Atlanta, GA (BlackNews.com) — Activists in Georgia say a new bill being proposed by five state lawmakers will lead to the mass incarceration of children as young as 13. It’s known as the Gang Bill (House Bill 994), and it was sponsored by State Representatives Bert Reeves, Barry Fleming, Chuck Efstration, Andy Welch, and Ginny Ehrhart.
The bill comes on the heels of Georgia making substantial changes to reform the criminal justice system. By the end of former Governor Nathan Deal’s final term, the State had created an accountability court, reduced mandatory minimum sentences, allowed prosecutors to choose diversion programs, and reduced certain nonviolent felonies to misdemeanor offenses.
It currently costs the state $20,000 a year to house an inmate, and the changes kept hundreds of young men and women out of the system.

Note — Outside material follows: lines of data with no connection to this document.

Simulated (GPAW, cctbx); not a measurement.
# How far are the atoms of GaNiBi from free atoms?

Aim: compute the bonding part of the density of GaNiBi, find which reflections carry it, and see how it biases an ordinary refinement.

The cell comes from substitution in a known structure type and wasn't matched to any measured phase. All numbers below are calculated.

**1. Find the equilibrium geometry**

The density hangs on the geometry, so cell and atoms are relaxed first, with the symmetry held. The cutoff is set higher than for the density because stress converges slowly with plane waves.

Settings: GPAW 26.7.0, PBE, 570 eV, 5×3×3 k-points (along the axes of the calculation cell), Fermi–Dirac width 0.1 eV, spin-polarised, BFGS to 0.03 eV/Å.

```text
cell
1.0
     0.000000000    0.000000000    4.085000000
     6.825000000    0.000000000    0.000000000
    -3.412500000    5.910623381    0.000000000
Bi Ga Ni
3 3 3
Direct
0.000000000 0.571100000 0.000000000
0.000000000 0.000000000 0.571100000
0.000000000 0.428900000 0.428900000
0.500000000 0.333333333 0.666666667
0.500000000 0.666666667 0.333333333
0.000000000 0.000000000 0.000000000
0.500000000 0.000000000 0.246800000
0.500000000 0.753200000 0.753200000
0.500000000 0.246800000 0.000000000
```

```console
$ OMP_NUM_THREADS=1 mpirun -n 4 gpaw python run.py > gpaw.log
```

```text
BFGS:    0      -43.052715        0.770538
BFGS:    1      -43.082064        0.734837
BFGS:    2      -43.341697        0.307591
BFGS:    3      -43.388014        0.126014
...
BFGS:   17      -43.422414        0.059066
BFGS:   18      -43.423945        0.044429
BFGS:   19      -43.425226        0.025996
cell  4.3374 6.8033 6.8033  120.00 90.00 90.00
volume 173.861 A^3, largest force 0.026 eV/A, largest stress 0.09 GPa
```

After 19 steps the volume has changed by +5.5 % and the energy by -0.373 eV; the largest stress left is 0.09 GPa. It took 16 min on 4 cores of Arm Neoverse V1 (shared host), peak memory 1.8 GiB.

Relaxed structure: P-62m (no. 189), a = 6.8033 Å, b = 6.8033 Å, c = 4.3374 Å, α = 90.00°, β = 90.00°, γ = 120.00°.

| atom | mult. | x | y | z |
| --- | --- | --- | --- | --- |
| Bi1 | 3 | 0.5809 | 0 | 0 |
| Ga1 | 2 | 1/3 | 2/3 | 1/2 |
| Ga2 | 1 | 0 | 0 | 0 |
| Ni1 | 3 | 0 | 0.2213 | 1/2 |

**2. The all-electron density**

Although Georgia is already home to the toughest gang laws in the nation, the five lawmakers are seeking:
* To expand the definition of “criminal gang activity” to include charges such as felony obstruction or hindering a law enforcement officer and burglary with intent to commit a sexual offense
* To establishe “criminal gang activity” as a criterion for juvenile courts to consider for adult prosecution
* To create multiple counts of criminal gang activity for similar conduct
* and to allow civil actions against people alleged to be in a gang
District Attorneys across Georgia have stated that they find the bill to be “problematic.”
DeKalb District Attorney Sherry Boston was quoted in the Atlanta Journal-Constitution, saying, “I do not think this bill is necessary. I am very concerned about moving juveniles out of the juvenile system into the adult criminal system. The resources and the things we’re doing in the juvenile system are dedicated to the rehabilitation and turn around. The adult system just isn’t.”
Activists in Georgia are encouraging residents to learn about House Bill 883, which is sponsored by Rep. Carl Gifford. The bill would create a task force to work with schools, community organizations, and social service agencies to develop initiatives to sway teens and young adults from gangs.